Iran nuclear deal parties eye US return to accord
The remaining parties to the ailing 2015 Iran nuclear deal say that they are preparing for the possible return of the US to the pact as President-elect Joe Biden readies to take office next month.
Biden, who takes office on January 20, has signaled Washington would rejoin the so-called Joint Comprehensive Plan of Action (JCPOA), which was aimed at limiting Iran’s nuclear program.
The deal has been unraveling ever since outgoing President Donald Trump dramatically withdrew from it in May 2018 and imposed crippling economic sanctions on Tehran.
“Ministers acknowledged the prospect of a return of the US to the JCPOA and underlined their readiness to positively address this in a joint effort,” a statement on behalf of ministers from Iran, China, Russia, Germany, France and the UK says after Monday morning’s online meeting.
Tehran has retaliated to US sanctions by progressively abandoning limits on its nuclear activity laid down in the deal.
Most recently Iran announced it planning to install advanced centrifuges at Iran’s main nuclear enrichment plant in Natanz, a plan condemned by France, Germany and Britain — collectively known as the “E3” — as “deeply worrying.”
German Foreign Minister Heiko Maas says that the change of administration in the US meant that there was “a last window” for progress that “shouldn’t be wasted.”
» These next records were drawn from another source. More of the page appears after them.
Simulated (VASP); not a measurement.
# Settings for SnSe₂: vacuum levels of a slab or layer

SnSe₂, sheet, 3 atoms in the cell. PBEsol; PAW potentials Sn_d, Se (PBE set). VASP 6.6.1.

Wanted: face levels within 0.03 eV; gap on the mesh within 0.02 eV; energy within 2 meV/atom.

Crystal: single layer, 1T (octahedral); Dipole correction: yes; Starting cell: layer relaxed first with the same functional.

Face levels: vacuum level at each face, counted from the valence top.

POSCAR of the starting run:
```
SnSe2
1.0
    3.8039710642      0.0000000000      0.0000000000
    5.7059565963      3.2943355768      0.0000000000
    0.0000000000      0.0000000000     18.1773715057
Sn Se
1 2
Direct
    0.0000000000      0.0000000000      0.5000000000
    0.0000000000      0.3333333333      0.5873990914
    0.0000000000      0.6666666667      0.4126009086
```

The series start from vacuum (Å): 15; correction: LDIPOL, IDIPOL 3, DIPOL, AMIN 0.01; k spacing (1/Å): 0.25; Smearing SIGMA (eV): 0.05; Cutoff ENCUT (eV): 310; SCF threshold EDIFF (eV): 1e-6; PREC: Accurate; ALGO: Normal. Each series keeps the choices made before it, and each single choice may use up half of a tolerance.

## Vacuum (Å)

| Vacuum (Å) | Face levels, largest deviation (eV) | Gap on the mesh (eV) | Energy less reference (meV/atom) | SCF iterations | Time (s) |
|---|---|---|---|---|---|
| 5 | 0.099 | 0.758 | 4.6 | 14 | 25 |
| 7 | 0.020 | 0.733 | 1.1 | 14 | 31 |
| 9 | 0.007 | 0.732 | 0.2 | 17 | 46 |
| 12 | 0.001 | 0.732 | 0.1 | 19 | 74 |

“There can be no more tactical maneuvers of the kind we have seen all too often recently,” Maas warned at a press conference, adding that such actions “would only further undermine the agreement.”
His British counterpart Dominic Raab says that at the meeting he had “made it absolutely clear Iran must not implement the recently announced expansions to its nuclear program.”
“To do so would undermine the opportunities for progress we hope to see in 2021,” Raab adds in a tweet.